A Queer Film Classic

series edited by Thomas Waugh & Matthew Hays, by Jason Garrison

tagged: history & criticism
Description

Montreal Main: A Queer Film Classic considers the brilliant yet neglected 1974 Canadian film set in Montreal's bohemian neighborhood "The Main" and hailed at its premiere at the Whitney Museum of American Art. The movie, directed and starring Frank Vitale, is both a great indie film and a great queer film; a fascinating cinema vérité take on North American social mores and relationships in the 1970s, about a twentysomething photographer living among the outcasts, junkies, and artists populating the Main, and his growing obsession with Johnny, the young son of acquaintances, a relationship that is doomed from the start. Disarming in its matter-of-fact treatment of potentially sensational themes, Montreal Main is a quiet yet powerful look at human relations among the post-flower power generation.

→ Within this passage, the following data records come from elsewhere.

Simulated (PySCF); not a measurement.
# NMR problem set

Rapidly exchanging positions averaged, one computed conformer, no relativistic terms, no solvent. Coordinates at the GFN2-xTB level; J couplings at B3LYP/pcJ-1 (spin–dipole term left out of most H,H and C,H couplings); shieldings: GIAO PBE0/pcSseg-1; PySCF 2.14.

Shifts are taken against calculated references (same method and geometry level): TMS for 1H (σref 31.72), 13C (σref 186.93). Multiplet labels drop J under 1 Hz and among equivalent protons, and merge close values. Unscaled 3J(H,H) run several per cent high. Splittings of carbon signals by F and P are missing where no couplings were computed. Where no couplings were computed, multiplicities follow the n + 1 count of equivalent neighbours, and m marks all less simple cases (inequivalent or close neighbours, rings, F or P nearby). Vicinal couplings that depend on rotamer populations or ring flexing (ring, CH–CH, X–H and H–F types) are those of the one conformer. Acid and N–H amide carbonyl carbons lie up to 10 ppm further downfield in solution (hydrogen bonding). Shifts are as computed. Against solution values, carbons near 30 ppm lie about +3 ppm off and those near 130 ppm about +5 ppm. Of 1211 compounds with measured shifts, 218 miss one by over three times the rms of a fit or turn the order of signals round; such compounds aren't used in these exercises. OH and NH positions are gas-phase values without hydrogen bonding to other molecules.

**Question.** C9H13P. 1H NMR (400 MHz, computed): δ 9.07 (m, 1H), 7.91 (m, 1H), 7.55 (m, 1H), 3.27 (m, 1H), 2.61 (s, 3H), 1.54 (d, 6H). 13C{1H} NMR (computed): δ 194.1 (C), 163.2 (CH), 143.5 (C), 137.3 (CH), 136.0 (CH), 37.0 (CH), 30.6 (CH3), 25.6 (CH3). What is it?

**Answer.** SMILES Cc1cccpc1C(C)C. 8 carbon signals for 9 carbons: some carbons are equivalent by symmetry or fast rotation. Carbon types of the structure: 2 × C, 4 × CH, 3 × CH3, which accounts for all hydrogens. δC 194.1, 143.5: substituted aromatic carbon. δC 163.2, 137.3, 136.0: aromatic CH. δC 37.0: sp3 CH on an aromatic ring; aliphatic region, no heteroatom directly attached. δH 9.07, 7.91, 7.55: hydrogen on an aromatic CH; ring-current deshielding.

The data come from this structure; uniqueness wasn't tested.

The book, a collaboration between Thomas Waugh and Jason Garrison, details the nuanced history of this peculiar film, which was released on DVD for the first time in 2009. It also considers the politics and aesthetics of the trope of intergenerational love that director Vitale and collaborators Allan Moyle and Stephen Lack so brazenly probed, in a way that would make the film virtually impossible to produce in present day.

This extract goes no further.